Warning tape and a "Keep Out" sign cordons off Dennis Lab School's Kaleidoscope Campus in Decatur on June 27, 2023.

DECATUR – Teachers herd children into cars and buses at the Garfield Learning Academy in southern Decatur. 

All the students hail, though, from Dennis Lab School on the western side of the city. Their two home school buildings were shuttered this summer when Decatur Public Schools District 61 realized they had major structural problems. 

“It was shocking that all of a sudden the two buildings were condemned and that they couldn’t hold classes in them anymore,” said grandfather John Shores, Jr. 

Even with a long family history at Dennis, he did not expect the disrepair to be so bad. 

DPS District 61 did not expect the problem either. 

“As a board member and parent, I did not know the Dennis buildings were as bad as they were,” said DPS Board of Education member Kevin Collins-Brown. 

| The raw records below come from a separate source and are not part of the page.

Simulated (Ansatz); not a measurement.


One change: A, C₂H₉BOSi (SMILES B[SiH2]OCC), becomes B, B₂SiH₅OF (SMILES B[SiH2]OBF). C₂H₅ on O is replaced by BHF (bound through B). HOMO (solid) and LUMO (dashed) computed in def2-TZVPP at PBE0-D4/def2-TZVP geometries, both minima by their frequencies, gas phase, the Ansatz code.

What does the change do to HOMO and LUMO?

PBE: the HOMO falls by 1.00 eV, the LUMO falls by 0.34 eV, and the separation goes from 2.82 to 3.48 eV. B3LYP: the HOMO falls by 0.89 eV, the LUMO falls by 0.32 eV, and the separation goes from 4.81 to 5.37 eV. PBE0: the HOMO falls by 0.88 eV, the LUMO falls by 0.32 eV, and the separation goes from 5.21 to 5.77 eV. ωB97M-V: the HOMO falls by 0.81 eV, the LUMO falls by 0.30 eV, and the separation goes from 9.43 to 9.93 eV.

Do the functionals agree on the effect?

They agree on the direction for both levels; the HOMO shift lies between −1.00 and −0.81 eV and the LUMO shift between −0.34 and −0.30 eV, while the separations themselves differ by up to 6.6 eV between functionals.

“It seemed to come out of nowhere.”

State-required inspections missed the danger

Decatur Public Schools had completed the inspections required by the state, but the reports did not turn up any signs of danger. 

Illinois requires school districts to bring outside an architecture firm or another expert into each school every 10 years to check smoke detectors, tripping hazards and other code violations. 

Dennis was inspected in 2013. The only clues were tiles popping and doors unable to close, according to University of Illinois structural engineering professor James LaFave. 

“It does not seem that this 10-Year Health/Life Safety inspection is by itself likely to tease out structural engineering shortcomings,” LaFave said. 

According to an emailed statement from the Illinois State Board of Education, the 10-Year Health/Life Safety survey will not catch structural issues – unless they are manifesting in a visible way. 

District 61 only found out it had problems in the two century-old buildings when they brought in a structural engineer in May to look at ceiling leaks and other issues raised by teachers.

After the initial findings, a second engineering company confirmed that an outer wall in one building was bowing, and a main staircase in the other was pulling away from the wall. 

LaFave said these issues could have caused injuries in the right context. 

“In the case of an emergency where everybody’s trying to exit the building all at the same time, it could be packed with people and completely loaded. That’s the time when it would most likely pose the greatest vulnerability of actual structural collapse,” LaFave said. 

Parents, board members request structural inspections

Dana Granados picks her kindergartener up from Dennis Lab School’s temporary location at Garfield Learning Academy in Sept. 2023. She supports annual structural inspections, even if they are expensive.

What should be done to prevent other buildings from crumbling? 

The state should change the 10-year checklist to include structural inspections and cover the cost for districts, according to board member Kevin Collins-Brown. 

“This is not an isolated incident. I’m sure Decatur is not the only community with older schools,” Collins-Brown said. 

About 1,000 schools were listed as needing structural repairs during the last state Capital Needs Assessment Survey. The cost to repair the schools would be about $460 million dollars. 

There might be more. Only half of the districts in the state answered the survey. 

Fellow board member Alana Banks said school buildings could last longer with better inspections. 

“If we had seen this maybe 10 years ago, we could have done something to prevent it,” Banks said. 

Those picking up kids at Garfield Learning Academy agreed that schools should do regular structural inspections. 

Even if it is expensive, grandfather John Shores Jr. thought the inspections should take place twice a year. 

“Expense isn’t any cost if it’s going to protect the children and the people that work there. They shouldn’t be worried about that,” Shores said. 

The cost of the Dennis surprise has been steep

Structural engineers reported in June 2023 to Decatur Public Schools that the third story walls of the Dennis Lab School Kaleidoscope Campus (pictured) were leaning out. The engineers recommended partially demolishing the wall. Emily Hays/Illinois Public Media

Decatur Public Schools plans to spend up to $2 million on mobile classrooms this year, so all Dennis students can fit on the Garfield Learning Academy campus. 

The district is also paying to have the rest of its schools structurally inspected. 

“There’s no room to move anyone else if this were to happen again in this timeframe, but we also don’t want this to happen again,” Collins-Brown said. 

And none of this includes how much – or where the money will come from – to fix the problems at the Dennis Lab School buildings.

The students, though, are adjusting to their new setting. 

John Shores, Jr’s granddaughter takes classes in the newly constructed, mobile buildings. 

“My granddaughter doesn’t have a problem. It’s amazing how the kids have adapted to the situation,” Shores said. 

Emily Hays is a reporter for Illinois Public Media. Follow her on Twitter@amihatt.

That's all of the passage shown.